Accolade's diamond Geyser

Accolade is launching three varietal wines under its Geyser Peak Californian wine brand, which have been specifically developed for the UK consumer’s palate.

The UK’s biggest wine supplier spotted a gap in the market for Californian wines in the £6-£9 bracket and bought Geyser Peak from Ascentia Wine Estate last June. It has subsequently sold the Geyser Peak Winery to Francis Ford Coppola Winery but retained ownership of the brand.

Geyser Peak exports 20,000 cases a year to the likes of Germany, China and Japan, and has previously been on UK shelves.

For the relaunch, Accolade general manager Paul Schaafsma wanted to bring something “different, relevant and customer focused” to shelves.

Accolade sent its winemaker, Barry Dick, to the Golden State to work with Geyser Peak director of winemaking Ondine Chattan and create something unique for the UK.

Chattan said: “This new tier has never been made before and will only be exported to the UK. We found the UK consumer is looking for higher acidity, lower sugar and less oak.”

Geyser Peak is a geothermal area in California with steaming geysers and volcanic soil, and it was formerly a place where people would go to convalesce.

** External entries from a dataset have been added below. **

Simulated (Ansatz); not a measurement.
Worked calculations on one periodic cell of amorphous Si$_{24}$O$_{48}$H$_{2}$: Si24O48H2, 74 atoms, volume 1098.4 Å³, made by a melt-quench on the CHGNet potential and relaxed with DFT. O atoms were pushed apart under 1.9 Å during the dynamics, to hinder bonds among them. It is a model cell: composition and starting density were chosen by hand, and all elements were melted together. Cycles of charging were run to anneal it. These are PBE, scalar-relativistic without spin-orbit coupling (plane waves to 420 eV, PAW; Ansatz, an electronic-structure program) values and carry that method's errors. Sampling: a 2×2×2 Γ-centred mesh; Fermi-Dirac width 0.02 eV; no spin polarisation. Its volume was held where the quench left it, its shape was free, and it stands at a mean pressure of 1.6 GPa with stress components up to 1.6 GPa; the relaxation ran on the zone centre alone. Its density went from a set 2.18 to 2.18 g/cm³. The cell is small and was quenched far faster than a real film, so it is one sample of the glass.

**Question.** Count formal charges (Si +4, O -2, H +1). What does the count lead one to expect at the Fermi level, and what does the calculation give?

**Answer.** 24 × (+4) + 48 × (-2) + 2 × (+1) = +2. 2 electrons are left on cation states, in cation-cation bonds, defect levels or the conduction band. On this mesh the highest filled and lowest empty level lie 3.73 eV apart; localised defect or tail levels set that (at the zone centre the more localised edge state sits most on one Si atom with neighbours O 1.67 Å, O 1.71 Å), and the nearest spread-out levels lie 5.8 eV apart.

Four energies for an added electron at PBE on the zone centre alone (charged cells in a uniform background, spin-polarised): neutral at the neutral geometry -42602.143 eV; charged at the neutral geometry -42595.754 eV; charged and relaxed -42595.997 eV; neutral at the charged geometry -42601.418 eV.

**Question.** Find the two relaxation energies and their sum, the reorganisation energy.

The brand is starting with a UK take on Geyser Peak Sauvignon Blanc – its biggest US seller with 137,000 cases annually – as well as a Chardonnay and a Merlot, which are expected to hit domestic retailers’ shelves in June or July.

They are already available in World Duty Free with an rrp of £8.99.

In January 2014 a Pinot Noir, Cabernet Sauvignon and Pinot Grigio will follow. 

Schaafsma said: “You have got entry-level – Echo Falls, Blossom Hill, Gallo – and then premium. There is a hole in the market. We are not just duplicating something that exists. We expect listings with major retailers for it.”

He went on to stress his confidence in the UK wine market, adding: “We are absolutely committed to the UK market and one of the best-placed companies to cater to the UK market. We are growing and we are positive about 2013 and 2014.

“We want to become a one-stop shop. If you just have one country you have the problems with exchange rates. If you are not packing in the UK you can’t meet a certain price point. As other people fall by the wayside we are there to scoop up the opportunities and be a solid, dependable supplier.”